PBR.com: That’s probably a good thing!
FR: “I think it has to be. If you’re physically good and you’re mentally good but you just think you should retire, then no. And I went through that a few years before. Sean Gleason talks about how four years ago we had this talk, because I just felt like I never want to wear out my welcome. I never wanted to be the guy that people said, ‘Ugh, I wish he’d retire,’ or, ‘He used to be good.’ And I just never really felt like I got to that point. And as I started feeling that, that’s when it became reality. I went through it for a long time, thinking I should just retire, but I was still good.”
PBR.com: You’re now the PBR’s Senior Vice President of Fan Engagement. How are you enjoying this next stage of your career?

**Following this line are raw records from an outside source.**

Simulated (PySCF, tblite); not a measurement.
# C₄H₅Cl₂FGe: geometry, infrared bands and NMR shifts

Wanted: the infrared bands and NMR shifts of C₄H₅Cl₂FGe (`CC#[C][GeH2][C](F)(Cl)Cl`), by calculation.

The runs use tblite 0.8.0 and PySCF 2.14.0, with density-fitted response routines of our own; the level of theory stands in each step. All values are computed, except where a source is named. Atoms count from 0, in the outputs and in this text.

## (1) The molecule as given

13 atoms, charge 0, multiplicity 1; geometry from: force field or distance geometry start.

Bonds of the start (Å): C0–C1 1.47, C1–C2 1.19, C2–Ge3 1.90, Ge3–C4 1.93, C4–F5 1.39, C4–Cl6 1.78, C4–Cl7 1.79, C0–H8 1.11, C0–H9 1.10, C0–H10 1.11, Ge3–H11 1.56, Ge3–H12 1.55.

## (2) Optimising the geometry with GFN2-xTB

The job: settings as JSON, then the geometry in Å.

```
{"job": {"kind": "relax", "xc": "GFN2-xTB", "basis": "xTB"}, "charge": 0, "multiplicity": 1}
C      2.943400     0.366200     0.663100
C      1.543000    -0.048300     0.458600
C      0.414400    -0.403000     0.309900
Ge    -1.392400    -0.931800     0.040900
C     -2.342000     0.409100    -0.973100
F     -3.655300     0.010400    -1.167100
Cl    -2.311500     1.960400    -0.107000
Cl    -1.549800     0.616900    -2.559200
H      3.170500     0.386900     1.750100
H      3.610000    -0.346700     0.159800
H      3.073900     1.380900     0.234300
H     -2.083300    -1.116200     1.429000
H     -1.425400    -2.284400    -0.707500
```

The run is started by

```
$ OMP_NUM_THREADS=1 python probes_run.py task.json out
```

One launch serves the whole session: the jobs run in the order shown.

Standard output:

FR: “I feel like I’m learning a lot. I get a lot of people saying, ‘Oh, going into the office, is that driving you crazy?’ Well, I like that. I was a schoolteacher for a couple years, so I like the interaction. I like a nice office atmosphere. I like dealing with people. I always was very interested in what we were doing as a company, even when I was in the arena. So I’m not coming in completely cold. But yeah, I do like it. Like I said, it’s hard not being that guy, but I hope I have some input. My job is a little abstract, almost consulting on things, and I’m proud to still kind of be a face of the company a little. What I always want to tell people is there’s a lot going on in this company. It’s a big deal. We’re a huge, influential sport company in the Western sports world, and if I can influence a little and make sure we’re wearing our cowboy hats right… [laughs] I’ve always looked at things pretty deeply, so I hope that that helps. I would like to be an influence somehow.”
PBR.com: Is there anything else you’d like to add?
FR: “When you ask about what it feels like or what my thoughts are, I think I forget to say I’m just very appreciative of everyone that was involved in my career, and everyone who voted me, thinks enough of me to do this. My parents, two of my brothers and sister, my girls. Actually, she’s my ex-wife now, but she ran our business for years. I will say this: it is a hard business, and I think when people look from the outside, they go, ‘Oh my god, what a great career. You got to travel all over, and you made a good living.’ But you’d be hard-pressed to find anyone in this business who doesn’t have regrets about the path their life took or decisions made. It was hard. It was hard on my family. My marriage ended, and that’s a huge regret, something I still struggle with. I don’t know how to say it, but there’s more to this business, and if you can get through it and come out on the other end with some big honors and your family behind you, that’s a big accomplishment. [laughs] It’s not all glamour. It’s a lot of being away from home and missing a lot of my kids’ stuff. Luckily, I’m still very close with them, and I’m pretty close with their mom. So yeah – there’s been some struggles, for sure.”